I can't hear you over how awesome XBMC is (I wish)
September 28, 2011 2:01 PM   Subscribe

Background music and effects are way louder than voices in XBMC, so much so that I have to get up and turn the volume down every time theme song or music comes on during TV shows or movies for fear of disturbing neighbors (not to mention that they're uncomfortably loud).

The volume normalization that's part of my sound card doesn't seem to do much. It seems to be a problem when I play the videos in VLC as well, so it must be the audio stream of the file itself.

I don't really get how equalizers work, could that do anything? It doesn't seem like XBMC has anything built in that could do this either, and google hasn't turned up any plugins.

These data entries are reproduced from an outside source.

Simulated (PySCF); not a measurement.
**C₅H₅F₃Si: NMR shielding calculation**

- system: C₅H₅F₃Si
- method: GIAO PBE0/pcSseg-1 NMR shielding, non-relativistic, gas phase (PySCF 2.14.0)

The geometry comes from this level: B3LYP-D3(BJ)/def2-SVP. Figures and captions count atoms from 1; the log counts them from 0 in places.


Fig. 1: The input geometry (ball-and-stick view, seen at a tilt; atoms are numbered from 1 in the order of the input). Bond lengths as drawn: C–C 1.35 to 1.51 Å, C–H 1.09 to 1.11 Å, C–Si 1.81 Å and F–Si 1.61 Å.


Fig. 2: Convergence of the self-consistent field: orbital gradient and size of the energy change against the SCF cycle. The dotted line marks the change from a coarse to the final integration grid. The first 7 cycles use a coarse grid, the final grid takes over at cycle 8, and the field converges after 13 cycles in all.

Has anyone else encountered this problem? Is there anything I can do to fix it?
posted by Strass to Computers & Internet (12 answers total) 1 user marked this as a favorite
 
Is it possible that your setup thinks you have a center channel speaker and you don't? That's where voices are usually routed.
posted by The Bellman at 2:13 PM on September 28, 2011


Response by poster: I do have a center channel, although my left and right are way bigger speakers. I've tried boosting the center channels DB level in my audio level setup and it helps a little but doesn't fix the problem...
posted by Strass at 2:33 PM on September 28, 2011


I seem to observe the same phenomena on all my media, even my Netflix on Roku or PC. When watching movies I am constantly turning volume down for music and special effects, then turning it up so I can hear the voice dialogue. As other poster states, make sure you have PC/sound card configured for the correct speak arrangement. Try plain stereo.
posted by nogero at 2:40 PM on September 28, 2011


I was going to say the same thing as The Bellman. Just as an experiment, what happens when you tell the Xbox you only have stereo (two speakers) sound? If that doesn't at least make things useable, I think possibly your center speaker is shot.
posted by Nattie at 2:41 PM on September 28, 2011


It's the way that the audio is encoded down to stereo.

Since voices on most movies/HDTV are encoded to the center channel. When you download something from Bittorrent, play Hulu/Netflix, or some other sort of video content, that center channel content is getting canceled somewhat when it's dumped down to stereo. Some voice content is present in the stereo channels, but there's a phase differential that comes into play when you duplicate the center content on those channels.

TL;DR, it's the way the video is encoded.
posted by chrisfromthelc at 2:56 PM on September 28, 2011


Does your soundcard support virtual surround sound? Does it happen when you play regular DVDs?
posted by empath at 3:14 PM on September 28, 2011


It sounds like you're listening to the L-R channel of MS encoding. It could be a problem introduced during transcoding (when the version your playing was converted from the source video), but if it's happening to everything it could also be a matter of channels being mixed improperly by the decoder, or even something like having your audio-out set up improperly. Look for settings like "joint stereo", which does this sort of mixing.
posted by AzraelBrown at 7:00 PM on September 28, 2011


Response by poster: I set it to stereo and it helps but now nothing at all is coming out of my rear speakers. Is there a way to keep both?
posted by Strass at 7:05 PM on September 28, 2011


I had this same problem on my XBMC install. The issue is that XBMC has no sort of dynamic range compression built in. This is a much lamented omission that will hopefully be corrected in a future version.

In any case, you can solve the problem easily enough assuming you're using Windows 7. Here's what I did:

Open Control Panel
Click Sounds
Select your default speakers on the Playback tab and click Properties
Click Enhancments
Check the box marked Loudness Equalization
Optional: Click Settings after checking Loudness Equalization and play with the release time. Basically, this affects how long the dampening will last on sudden loud noises.

Since enabling this I've had little to no problems with sudden volume bursts on my XBMC install (which I use exclusively all media playback on my HTPC - DVDs, Blu-Rays, music, etc).
posted by sprocket87 at 12:21 PM on October 1, 2011 [1 favorite]


"which I use exclusively for all media playback..."
posted by sprocket87 at 12:22 PM on October 1, 2011


Oh, and I don't know what you're using for a stereo amplifier / receiver, but decent, newer receivers have compression control built in, which would probably be superior than Windows' built-in compressor anyway. Worth taking a look at your stereo receiver's manual to see if it has that.
posted by sprocket87 at 12:25 PM on October 1, 2011


Sorry for the quadruple post: After reading some more on the XBMC forums it looks like a compression control was actually added in a recent build (recent as in four days ago)!